Most of the discussion in this blog centers on what is called infrastructure mode wireless networking. In this mode, for example, an access point transmits and receives signals from wireless clients in much the same way that a network hub can accept Ethernet cables being plugged into its open ports.
Infrastructure networks force users to authenticate themselves and impose other restrictions to limit who can connect to a network, as well as provide fast direction for packets bound to one system or another. Also, when a wireless device such as an access point fails, most infrastructure networks lose their coverage for that particular area.
Depending upon your purpose, there are different types of community networks to consider:
- An ad hoc network for fast client-based peer-to-peer networking.
- A portal WLAN with authentication, management, and restrictions to specific content.
- An extended WLAN with users who have managed domain accounts.
- A hotspot or an open WLAN where anyone who can receive the signal can connect.

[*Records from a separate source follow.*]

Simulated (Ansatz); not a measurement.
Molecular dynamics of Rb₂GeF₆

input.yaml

All of these different types of networks can serve as network neighborhoods, and each is useful in specific types of situations. Let’s take a look at when you might want to use each one.
Ad Hoc Wireless Networks
For situations where there are transitory communities that need to wirelessly network, such as a class or lab session, a convention hall, or some such thing, users can create a wireless network in the ad hoc mode using their network cards as nodes in a temporary network.
Ad hoc networking, sometimes called peer-to-peer networking, shares the same wireless bandwidth and only requires that a user connect up to the open network, usually without any authentication. When one user streams a large multimedia file over an ad hoc network the impact is felt by all users, as the bandwidth is used up.
Ad hoc networks aren’t meant to be performance champions; they are meant to provide substantial ease of use to the users. Peer-to-peer networks is what Windows for Workgroups offered in the early 1990s, and is made available to developers for Windows as a Microsoft SDK (software development kit).
The peer-to-peer model was probably made famous to everyone by the now defunct music sharing software Napster. You can find numerous examples of peer-to-peer networking applications that you can use on your own ad hoc network including LANster, Grokster, Blubster, BearShare, a variety of applications that run on a Gnutella network, and others.
If you want to set up an ad hoc network that provides Internet access to users, you can set up a mode on nearly all access points called “ad hoc” and that will allow connections.
You might use an ad hoc network when you have a group of family members come to your house to swap digital picture albums, or to create a picture album from everybody’s photos for a commemorative CD-ROM for your grandparents’ fiftieth wedding anniversary.
With everyone connected, you might share your My Pictures folder, allowing each person in the group to access and edit that folder, adding their photos as required.
If you had thousands of pictures, you might want to let everyone view the photos of interest and add them to the final photo folder. An ad hoc wireless network would work well for this situation.
To set up an ad hoc network, do the following:
- Check that you are all using the same networking standard: 802.11a, b, or g.
- Have your clients set their network adapters to the ad hoc mode and set the network SSID to the same value.
- Set all client adapters to the same channel.
- Disable WEP for easier connection.
- Save these settings as a specific network connection in case you want to apply them sometime in the future.
- Setup your network shares.
- Make sure that everyone has their personal firewalls either turned off or set to allow certain kinds of file sharing.
Once your settings are correct, joining an ad hoc network means just showing up; your wireless NIC should connect automatically. You’ll find instances where establishing an ad hoc network doesn’t work.
Sometimes this problem is hardware related; ad hoc networking is part of the 802.11 standard but few manufacturers test their cards for compatibility. More often you will find that there is some problem with the IP address.
We recommend that you use static IP addresses for small ad hoc networks, so you want to make sure that the correct address ranges are assigned and that there are no IP address duplicate pair (address conflicts). If you are using DHCP for an address provider, you should check to see that your DHCP service has actually given out a valid IP address.